It is clear to anyone who is watching the marketing and business practices of comic books here in the U.S. (except, apparently, to those folks actually running the three or four major companies) that if the industry is to survive at all, there needs to be a very major paradigm shift in the way comics are presented, marketed, and distributed to the public at large.
Sure, sure, ultimately we are talking print vs. digital, but even the actual distribution methodology and final production methods themselves are secondary, for if comics can’t hang on to and/or make an effort to actually attempt to rebuild its swiftly deserting, and disillusioned audience, it will never survive the coming decade.
While this may sound overly dramatic, and even somewhat pre-apocalyptic, it really isn’t. To be sure, even though comic book characters and themes are experiencing a new resurgence in virtually every media save for its native form. Even this renewed interest in the art form won’t save the actual medium of comics from an untimely (and undeserved) premature end.

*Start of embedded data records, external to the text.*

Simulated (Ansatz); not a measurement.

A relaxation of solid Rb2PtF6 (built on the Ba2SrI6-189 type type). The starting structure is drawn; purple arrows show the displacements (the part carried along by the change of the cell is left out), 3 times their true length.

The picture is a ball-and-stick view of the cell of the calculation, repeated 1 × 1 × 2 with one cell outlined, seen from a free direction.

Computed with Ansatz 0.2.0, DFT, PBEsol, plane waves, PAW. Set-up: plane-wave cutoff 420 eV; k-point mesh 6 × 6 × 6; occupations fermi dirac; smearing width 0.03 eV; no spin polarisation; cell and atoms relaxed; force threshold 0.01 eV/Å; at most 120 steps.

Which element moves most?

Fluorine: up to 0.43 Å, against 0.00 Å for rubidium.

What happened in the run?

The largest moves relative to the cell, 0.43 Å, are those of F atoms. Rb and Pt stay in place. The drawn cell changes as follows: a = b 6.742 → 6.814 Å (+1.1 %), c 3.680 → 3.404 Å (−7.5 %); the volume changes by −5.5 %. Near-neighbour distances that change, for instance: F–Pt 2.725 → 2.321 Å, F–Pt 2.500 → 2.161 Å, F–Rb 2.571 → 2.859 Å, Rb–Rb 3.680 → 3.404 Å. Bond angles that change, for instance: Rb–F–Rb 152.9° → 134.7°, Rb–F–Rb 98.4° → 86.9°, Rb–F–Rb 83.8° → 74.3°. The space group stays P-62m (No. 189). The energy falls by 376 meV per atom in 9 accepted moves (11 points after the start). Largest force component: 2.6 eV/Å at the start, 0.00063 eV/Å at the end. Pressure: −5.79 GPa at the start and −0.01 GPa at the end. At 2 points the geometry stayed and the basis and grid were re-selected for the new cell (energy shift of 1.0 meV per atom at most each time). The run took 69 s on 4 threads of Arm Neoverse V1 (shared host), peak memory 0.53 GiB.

In the past couple of years not only have several of the top-grossing movies been comic book-based (Spider-Man, X-Men, Iron Man, Batman), but quite a number of niche and critically acclaimed Indie comics have made the jump from the printed page to the silver screen as well (A History of Violence, The Road to Perdition, 30 Days of Night). Video games have also long drawn on comics for subject matter; comic books have even made a resurgence on TV of late (Walking Dead, Heroes, No Ordinary Family, Big Bang Theory).
And (as the commercials say) “that’s not all!” The comic book talent pool has been swelled by writers from other fields. Of late it seems that comic book companies have been tripping over themselves in their desire to hire film and TV writers to script their comics (J. Michael Straczynski, Jeph Loeb, Kevin Smith, Reginald Hudlin).
Yet even given the heightened awareness of comics, the pedigree of the talent pool, and the buzz-worthiness of the material itself, still the print runs of the books are dropping, like a proverbially stone, and the audience itself is shrinking faster than can be tracked. So, for whatever reason, comics just can’t seem to hang onto its ever-aging, and constantly disenfranchised audience.
To be sure, comic book publishers have tried to do the things they know how to do, only those things just wind up being more of the same — hire name writers, fan fav artists, licensing hot properties, stage “stunt” events, and issue variant and/or limited-edition comics or covers. Then they try to tap into whatever trend is hot this week: vampires, zombies, superheroes, mutants, dragons, robots, whatever; and churn out as many titles as humanly possible in this week’s “it” genre with no regard to flooding the market. Hence, if Monolith Comics Press has a big-budget movie starring their iconic Zombie, Vampire Cowboy-Merc coming out, look for the company to push out as many Zombie, Vampire Cowboy-Merc titles as they can find writers and artists to populate.
It somehow doesn’t matter if there are only 10,000 Zombie, Vampire Cowboy-Merc fans out there, and that by doubling and tripling the number of Zombie, Vampire Cowboy-Merc comics won’t so much ramp up the total number of books sold, but further divide the total number of books sold among how much money the already existing fans can possibly spend. (I once worked at a local festival that brought in one of those big carnival slides. The wait time for the 30-second ride was close to half an hour. The following year the guy brought in two giant slides. He didn’t double his money, he cut the wait time in half while only increasing his income by about 10%.)
The point being that twice as much product doesn’t necessarily mean twice as much income,
Yet — and this is the part that has always baffled me — the comic book companies almost never advertise or promote their product outside of their own field. Let me just let that sink in for a minute or two. Comic book companies rarely advertise or promote their comics outside of comic book publications. Yes, yes, action figures, video games, T-shirts, games, DVDs, movies and other licensed items that are based on the comic book characters themselves are advertised for and sold in non-comic markets, but the comic books themselves primarily pitch themselves to a comic book-buying audience in comic book-themed publications.
Think about that for a bit, and I’ll come back with how silly and self-destructive this behavior is and what comic book companies can (and should) do to fix this industry-ending, self-fulfilling prophetic problem.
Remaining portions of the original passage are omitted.